At a national meeting on diplomatic work in August 2004, China’s president Hu Jintao reiterated that China will continue its “independent foreign policy of peaceful development,” stressing the need for a peaceful and stable international environment, especially among China’s neighbors, that will foster “mutually beneficial cooperation” and “common development.” This policy line has varied little in intent since the People’s Republic was established in 1949, but the rhetoric has varied in its stridency to reflect periods of domestic political upheaval.

At its inception, the People’s Republic had a close relationship with the Soviet Union and the Eastern Bloc nations, sealed with, among other agreements, the China-Soviet Treaty of Friendship, Alliance, and Mutual Assistance signed in 1950 to oppose China’s chief antagonists, the West and in particular the United States. The 1950–53 Korean War waged by China and its North Korea ally against the United States, South Korea, and United Nations (UN) forces has long been a reason for bitter feelings.

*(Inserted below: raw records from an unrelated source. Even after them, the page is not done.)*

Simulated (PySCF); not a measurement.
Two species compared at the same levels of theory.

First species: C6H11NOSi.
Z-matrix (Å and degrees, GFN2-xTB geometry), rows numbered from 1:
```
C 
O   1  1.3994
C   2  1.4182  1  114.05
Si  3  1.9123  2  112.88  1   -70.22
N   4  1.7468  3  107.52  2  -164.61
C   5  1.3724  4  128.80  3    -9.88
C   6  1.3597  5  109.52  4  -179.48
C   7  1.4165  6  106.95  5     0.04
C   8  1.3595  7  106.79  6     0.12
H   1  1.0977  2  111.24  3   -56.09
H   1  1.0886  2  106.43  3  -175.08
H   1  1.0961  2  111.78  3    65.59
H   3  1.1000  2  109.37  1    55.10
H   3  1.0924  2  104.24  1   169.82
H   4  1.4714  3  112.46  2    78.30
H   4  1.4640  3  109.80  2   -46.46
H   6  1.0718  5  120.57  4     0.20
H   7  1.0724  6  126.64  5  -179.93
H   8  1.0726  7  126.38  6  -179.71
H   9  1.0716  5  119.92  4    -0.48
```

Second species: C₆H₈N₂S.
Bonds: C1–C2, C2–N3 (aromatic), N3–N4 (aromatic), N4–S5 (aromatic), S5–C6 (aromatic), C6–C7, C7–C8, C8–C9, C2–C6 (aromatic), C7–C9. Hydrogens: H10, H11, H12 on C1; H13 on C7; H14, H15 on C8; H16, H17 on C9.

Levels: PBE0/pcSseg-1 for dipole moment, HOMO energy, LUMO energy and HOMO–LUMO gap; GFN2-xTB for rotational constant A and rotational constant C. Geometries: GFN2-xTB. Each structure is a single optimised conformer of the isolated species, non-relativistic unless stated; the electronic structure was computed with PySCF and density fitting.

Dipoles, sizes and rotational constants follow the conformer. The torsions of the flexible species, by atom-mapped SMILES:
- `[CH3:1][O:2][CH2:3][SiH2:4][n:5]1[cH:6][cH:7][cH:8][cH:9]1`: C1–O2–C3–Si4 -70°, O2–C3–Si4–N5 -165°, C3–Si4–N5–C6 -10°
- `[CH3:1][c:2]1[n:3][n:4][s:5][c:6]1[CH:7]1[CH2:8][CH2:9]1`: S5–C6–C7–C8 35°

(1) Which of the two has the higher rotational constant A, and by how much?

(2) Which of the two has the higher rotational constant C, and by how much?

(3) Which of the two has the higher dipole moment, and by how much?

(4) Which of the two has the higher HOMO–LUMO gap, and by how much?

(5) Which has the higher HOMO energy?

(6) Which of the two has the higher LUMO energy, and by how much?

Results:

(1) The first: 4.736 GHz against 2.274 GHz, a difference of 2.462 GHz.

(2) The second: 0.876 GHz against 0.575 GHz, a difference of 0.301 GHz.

By the late 1950s, relations between China and the Soviet Union had become so divisive that in 1960 the Soviets unilaterally withdrew their advisers from China. The two then began to vie for allegiances among the developing world nations, for China saw itself as a natural champion through its role in the Non-Aligned Movement and its numerous bilateral and bi-party ties. By 1969 relations with Moscow were so tense that fighting erupted along their common border. China then lessened its anti-Western rhetoric and began developing formal diplomatic relations with West European nations.

Around the same time, in 1971, that Beijing succeeded in gaining China’s seat in the UN (thus ousting the Republic of China on Taiwan), relations with the United States began to thaw. In 1973 President Richard M. Nixon visited China. Formal diplomatic relations were established in 1978, and the two nations have experienced more than a quarter century of varying degrees of amiable or wary relations over such contentious issues as Taiwan, trade balances, intellectual property rights, nuclear proliferation, and human rights.

In October 2005, Secretary of Defense Donald Rumsfeld visited Beijing at the invitation of the minister of national defense and vice chairman of the Central Military Commission, Cao Gangchuan. Cao and Rumsfeld exchanged views on regional and international issues as well as on the future development of bilateral relations between their nations and armed forces. They agreed to work toward placing military relations on a level “commensurate with the relations with the two countries.”

China’s relations with its Asian neighbors have become stable during the last decades of the twentieth century. Despite a border war with India in 1962 and general distrust between the two (mostly over China’s close relationship with Pakistan and India’s with the former Soviet Union), in the early 2000s relations between the world’s two largest nations have never been more harmonious. China had long been a close ally of North Korea but also found a valuable trading partner in South Korea and eventually took a role in the early 2000s as a proponent of “six-party talks” (North Korea, South Korea, Russia, Japan, the United States, and China) to resolve tensions on the Korean Peninsula.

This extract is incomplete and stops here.